The Actor and The Person

So I’m supposed to be sitting here finishing of writing a screenplay and I get into a chat with a student. And she says this to me. “The best thing you did for me was to stop me wondering if I was good enough. I haven’t thought about that since. It was like I was in one place, and after the course I was up in the sky.”

Now that’s a lovely compliment to me and I’m not sharing it here to stroke my own ego. It just got me thinking, as these things always do, about the nature of the work and prompted a bit of a spiel.

As you know, I’ve studied the theory behind pretty much all actor training on this planet over the years and learned what the true objectives of each approach is. And there’s a little trap that I have to be very careful not to fall into, and that’s the trap of trying change the personality of a student. Great actor training is transformational, yes, but I often wonder if that’s the snare that Method sort of fell into. If the technique changes the person, fine. But the technique cannot be designed to change a person. The technique can only be designed to make the actor supremely proficient as an actor. Any other bi-product of personal change surely is incidental. Happily incidental, but incidental nevertheless.

Is attempting to change a person an exercise in playing God?

And yet again my mind brings me the other way. Should the work also keep a close eye on the personal development, or at least the development of the “personality” of the actor? After all, learning to be very good at what you do so that you don’t have to ask yourself if you are very good at what you do anymore, is liberating. It’s a gain in true confidence and a gain in artistic temperament. It liberates the actor from self-doubt and fears. And so SHOULD the technique be a guided personality change for the actor also, a bit like “life-coaching?”

Those of you who have shared a full time studio with me know that I teach through the same Asian based philosophies of Zen that are used in traditional martial arts teaching. These things are not all that prevalent in the work. They are briefly discussed when required, but in the process of the time there, the ability of the actor to let go of their self doubt can help the work move forward much more quickly. And so the technique removes self doubt, but if the actor too can remove self-doubt through a calm control of those emotional and mental cravings for validation, praise, promotion etc, the work can move forward even more quickly. So there are several exercises within the training that are designed purely to effect a control of the mind and emotions of the actor as a person. And I’m ok with that. I think.

At the end of the day, an acting teacher can’t change the personality of each actor in his/her group to somehow turn them all into the same person. That’s not what I’m suggesting. I mean there are still actors I’ve trained who are amazing who still contact me with self-doubts and worries that really are beneath their ability in my opinion. But that’s their personality. That meekness is a part of them and I don’t think it’s my business to beat that out of them in some way. But I do encourage them to try to rise above, and I give them tools to do that.

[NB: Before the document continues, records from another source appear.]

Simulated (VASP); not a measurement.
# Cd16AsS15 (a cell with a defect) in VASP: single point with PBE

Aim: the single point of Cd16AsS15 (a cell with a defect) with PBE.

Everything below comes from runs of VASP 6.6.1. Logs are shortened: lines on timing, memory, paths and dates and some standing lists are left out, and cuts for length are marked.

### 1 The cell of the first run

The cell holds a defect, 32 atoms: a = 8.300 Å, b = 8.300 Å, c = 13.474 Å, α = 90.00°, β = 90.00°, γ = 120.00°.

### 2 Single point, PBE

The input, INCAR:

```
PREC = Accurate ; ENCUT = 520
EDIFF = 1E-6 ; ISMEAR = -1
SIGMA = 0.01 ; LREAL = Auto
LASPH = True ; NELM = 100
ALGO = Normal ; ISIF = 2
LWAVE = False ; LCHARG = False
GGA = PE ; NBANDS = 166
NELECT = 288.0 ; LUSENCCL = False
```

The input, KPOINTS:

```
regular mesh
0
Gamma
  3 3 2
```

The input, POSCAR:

What is definitely true of all the successful actors I know is this: 1. They have ceased at a certain point questioning their ability as actors. This happens in the training phase. 2. They have stopped seeking praise, validation and promotion. 3. They have stopped competing with the world of the industry around them and begun to become truly creative. And sometimes that creativity takes the form of writing or directing rather than acting for a period of time too. In this way, they have shuffled off the labels that the industry places on them. They haven’t stopped promoting themselves. They have just changed the way they were doing it.

You see when the actor stops wondering if they’re good enough, stops seeking validation and stops competing with forces beyond his/her control, it leaves an awful lot more room. There’s just so much more thinking space and feeling space. There’s so much more creative space. And the irony of course is that once the actors I know created that space for themselves, along came boat-loads of validation, praise and promotion, which they really didn’t need or want anymore.

True success to me, that is, the success I want my students to enjoy, is the success of being contented. And that doesn’t mean apathetic either. Quite the opposite. I want them to have fun with their incredible ability. That’s the sky.